Photo: Cliff

Tonight, Jon Stewart ends his 16-year run as host of “The Daily Show.” Here are seven stories looking back at how Stewart became the most influential fake-news anchor in the history of television:

1. Is Jon Stewart the Most Trusted Man in America? (Michiko Kakutani, New York Times, Aug. 15, 2008)

“Hopefully the process is to spot things that would be grist for the funny mill,” Mr. Stewart, 45, said. “In some respects, the heavier subjects are the ones that are most loaded with opportunity because they have the most — you know, the difference between potential and kinetic energy? — they have the most potential energy, so to delve into that gives you the largest combustion, the most interest. I don’t mean for the audience. I mean for us. Everyone here is working too hard to do stuff we don’t care about.”

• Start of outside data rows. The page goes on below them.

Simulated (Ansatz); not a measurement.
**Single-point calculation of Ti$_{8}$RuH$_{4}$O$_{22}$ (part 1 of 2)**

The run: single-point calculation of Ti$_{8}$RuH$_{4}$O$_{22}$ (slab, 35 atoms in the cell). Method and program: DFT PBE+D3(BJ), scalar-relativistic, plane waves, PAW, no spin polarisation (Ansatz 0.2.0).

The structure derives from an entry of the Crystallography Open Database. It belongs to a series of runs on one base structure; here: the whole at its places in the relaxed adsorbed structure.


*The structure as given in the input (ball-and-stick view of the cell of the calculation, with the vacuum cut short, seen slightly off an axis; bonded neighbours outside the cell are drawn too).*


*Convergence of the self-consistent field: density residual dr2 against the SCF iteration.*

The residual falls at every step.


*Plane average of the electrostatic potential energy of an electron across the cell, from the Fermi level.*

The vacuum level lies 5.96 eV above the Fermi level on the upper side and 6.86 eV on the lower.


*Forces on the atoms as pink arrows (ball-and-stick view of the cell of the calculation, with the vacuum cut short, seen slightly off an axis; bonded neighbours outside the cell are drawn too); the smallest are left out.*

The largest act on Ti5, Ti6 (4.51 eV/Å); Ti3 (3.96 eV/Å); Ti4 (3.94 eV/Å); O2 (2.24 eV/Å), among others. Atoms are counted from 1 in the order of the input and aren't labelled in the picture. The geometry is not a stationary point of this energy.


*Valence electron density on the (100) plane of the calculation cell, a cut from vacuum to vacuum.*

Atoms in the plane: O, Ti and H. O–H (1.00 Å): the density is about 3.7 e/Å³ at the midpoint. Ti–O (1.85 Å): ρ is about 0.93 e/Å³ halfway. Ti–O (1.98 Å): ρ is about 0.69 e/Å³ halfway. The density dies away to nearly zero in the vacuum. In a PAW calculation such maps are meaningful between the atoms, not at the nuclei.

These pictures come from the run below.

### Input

2. In Conversation: Jon Stewart (Chris Smith, New York Magazine, Nov. 2, 2014)

An interview with the Daily Show host about making movies, the 2016 election, and why everybody loves Stephen Colbert.

3. Is It Funny Yet? (Tad Friend, The New Yorker, Feb. 11, 2002)

On his second night of doing standup at a Manhattan club called the Bitter End, Stewart changed his name. He explained, “The host’s hesitation at trying to pronounce my name the first night bothered me. And,” he continued, hesitantly, “there was slight leftover resentment at the taunting. You don’t want a tauntable handle in show business. And”—Stewart’s instinct for privacy and his instinct for honesty wrestled at even greater length—“some leftover resentment at my family.” His face was blank, drained of its antic warmth. He added quickly, “But I didn’t really change my name—I just shortened it. I didn’t want to go as far as making it Dirk Cloud, or Poopy Joe, the Rodeo Clown.”

4. Jon Stewart and the Burden of History (Tom Junod, Esquire, Sept. 15, 2011)

Junod writes how Stewart went from a popular fake-news anchor to someone “important”:

Even as the media and politicians he mocked so relentlessly lost their moral compass, he found his. He saw wrong and tried to right it; saw suffering and tried to heal it; saw war and tried to stop it; saw his old friend Anthony Weiner’s penis and tried to make jokes about it…

Sorry. It’s just that when you’re talking about Jon Stewart, you’re never just talking about Jon Stewart. You’re invoking the Jon Stewart narrative — the collective fantasy about Jon Stewart — and it leads to all sorts of inappropriate historical comparisons. You can even play the Jon Stewart Game, in which you start telling his story and see how long it takes you to compare him to someone he should feel really uncomfortable being compared to. See, he really is just a man, and a man from New Jersey at that.

5. A Very Young Jon Stewart’s 1994 Interview With New York Magazine (Chris Smith, Vulture)

A profile of Jon Stewart from his MTV days:

Even with a cheesy set and an odd schedule — weeknights at 10, except Thursdays — Stewart is beginning to draw the hip, younger audience that eludes Late Night With Conan O’Brien. MTV will make the challenge more overt in February, when it moves Stewart to 12:30 a.m., directly opposite Conan.

By then, Stewart will have paid his cable bill and had his service reconnected. There’s one talk-show competitor he’s had his eye on for years. “Robin Byrd,” he says. “The other night I’d been dialing for an hour and I finally got through. I said, ‘I just want to tell you ladies, I fought in Vietnam, and you are the kind of people that make America worth dying for.’”

6. Jon Stewart and ‘The Daily Show’: 9 Essential Moments (Jeremy Egner, Dave Itzkoff, Kathryn Shattuck, The New York Times, Aug. 4, 2015)

“As Mr. Stewart’s tenure comes to a close, ‘Daily Show’ writers, producers and guests look back on key moments from the host’s 16-year run, and reflect upon his legacy.”

7. Fresh Air: Jon Stewart Retrospective

Moments from Stewart’s past interviews with Terry Gross, including Stewart recapping a particularly strong moment for the show, when Congress was failing to approve funds for 9/11 first responders for chronic health issues:

The ability to articulate our sense of just absolute sadness but through a prism of comedy, like – we came in on that morning just really despairing as we watched this go down. And we walked out that night feeling like we had yelled and felt, you know, we had – we put it through the prism and the synthesis and the digestive process that we put it through and we made ourselves feel better. And we didn’t make ourselves feel better by ignoring it, by dismissing it, by not dealing with it. We made ourselves feel better by expressing our utter rage at the ineptness and lack of courage from our legislators. And we walked out of there that night feeling like, you know what? [Expletive] good day’s work. That was it.